Project Development Challenges

Massachusetts launched its RPS in 2003, and the standard has gradually increased over the past two decades.

The state has added several other standards and carveouts aimed at boosting specific resource types or attributes. Across New England, all six states have some form of RPS.

Prior to 2021, the ACP rate for Class I resources — the main category of renewables for the RPS program — was indexed for inflation. In 2021, the administration of Gov. Charlie Baker (R) began reducing the rate. Gov. Maura Healey (D) took office in early 2023.

While the consumer price index for the Northeast increased by about 15% between 2020 and 2023, the Class I ACP rate declined from over $70 to $40, where it remains today. The ACP rate for the CES, which can also be met with Class I RECs, sits at $35 today, compared to about $54 in 2020.

The CPS, which is intended to reduce peak-load emissions and is particularly important for energy storage resources, has kept a constant $45 ACP rate since its introduction in 2020.

As ACP rates have declined, mounting pressures from inflation, supply chain constraints, rising interest rates and regulatory battles have posed major challenges for clean energy development since 2020. These factors have made it harder for developers to finance new renewable projects and have helped contribute to a shortage of RECs on the market.

The New England Clean Energy Connect Project (NECEC), a major transmission line that will facilitate the import of up to 1,200 MW of power from Quebec, has faced major delays and is now expected to come online by early 2026. (See Avangrid Sues NextEra over ‘Scorched-earth Scheme’ to Stop NECEC.)

Vineyard Wind 1, which began producing power in early 2024 and was expected to be completed later in the year, has been prohibited from producing power since a blade collapsed in the summer and still has a significant amount of work remaining on construction. Developers recently resumed work installing turbine blades.

Earlier-stage offshore wind projects are also struggling; in 2023, the developers of two major wind projects totaling about 2,400 MW of capacity backed out of their contracts, citing cost increases. While Massachusetts and Rhode Island selected 2,878 MW of offshore wind power in a recent procurement, the contracts have not been finalized and will likely feature significantly higher prices than previous procurements. (See Multistate Offshore Wind Solicitation Lands 2,878 MW for Mass., RI.)

Michael Judge, undersecretary of energy at the Massachusetts Executive Office of Energy and Environmental Affairs, said the delays to NECEC have had a particularly large effect on the CES.

“The second that comes online, 20% of our electricity is going to come from [NECEC], and it’s going to generate Clean Energy Standard-eligible certificates,” Judge told RTO Insider. “That will likely significantly reduce — if not eliminate — the collection of ACP in that program.”

The Role of Portfolio Standards

“These portfolio standard programs on their own are not a very good tool for financing projects; the way that projects get financed is through long-term contracts,” Judge said, adding that developers “assign a very low value to the RECs beyond the first few years of a project, because the prices can swing pretty significantly.”
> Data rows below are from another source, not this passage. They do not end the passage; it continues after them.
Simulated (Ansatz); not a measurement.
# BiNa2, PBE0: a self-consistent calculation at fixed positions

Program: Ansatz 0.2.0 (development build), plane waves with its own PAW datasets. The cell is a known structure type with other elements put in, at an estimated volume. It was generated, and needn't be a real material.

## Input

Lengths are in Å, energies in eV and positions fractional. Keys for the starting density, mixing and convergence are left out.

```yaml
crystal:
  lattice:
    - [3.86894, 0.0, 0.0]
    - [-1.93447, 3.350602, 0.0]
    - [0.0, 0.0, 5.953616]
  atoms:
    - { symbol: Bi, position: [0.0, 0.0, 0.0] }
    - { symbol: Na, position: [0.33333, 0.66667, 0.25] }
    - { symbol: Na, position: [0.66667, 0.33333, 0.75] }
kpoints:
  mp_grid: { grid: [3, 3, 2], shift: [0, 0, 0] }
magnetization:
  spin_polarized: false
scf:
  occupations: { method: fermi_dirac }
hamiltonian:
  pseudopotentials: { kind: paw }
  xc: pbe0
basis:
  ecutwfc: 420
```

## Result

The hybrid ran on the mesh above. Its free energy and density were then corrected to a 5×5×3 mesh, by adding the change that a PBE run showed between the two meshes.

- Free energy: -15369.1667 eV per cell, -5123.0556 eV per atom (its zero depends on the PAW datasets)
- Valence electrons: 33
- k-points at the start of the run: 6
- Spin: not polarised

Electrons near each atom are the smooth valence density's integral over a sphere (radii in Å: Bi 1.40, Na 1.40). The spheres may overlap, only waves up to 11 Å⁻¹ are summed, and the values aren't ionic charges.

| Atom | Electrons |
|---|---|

In addition to power purchase agreements, the state’s Solar Massachusetts Renewable Target program is specifically aimed at supporting the development of solar within the state, Judge noted.

“The RECs alone are not the driving force for most project development,” said Jessica Robertson, director of policy and business development in New England for New Leaf Energy. Robertson said REC markets are “certainly a piece of the puzzle, but generally … developers are still seeking a PPA or some other long-term contract.”

Massachusetts Department of Energy Resources Commissioner Elizabeth Mahony | © RTO Insider LLC

Glenvale’s Foley said most developers prefer procurements as financing mechanisms but said he thinks the REC markets could provide significant value for new projects if the markets are set up to serve this purpose.

In comments submitted to the DEP in early 2024, Glenvale asked the DEP to “consider improvements to the CES program that can stimulate new project supply to Massachusetts energy consumers.” The company recommended that the department raise the ACP to account for inflation and incentivize long-term contracts for RECs to help stimulate project development.

Larry Chretien, executive director of the Green Energy Consumers Alliance, has also argued in favor of increasing the Class I ACP rate. He said the markets have shown that the current rate is “absolutely” too low and is “not helping new projects get built.”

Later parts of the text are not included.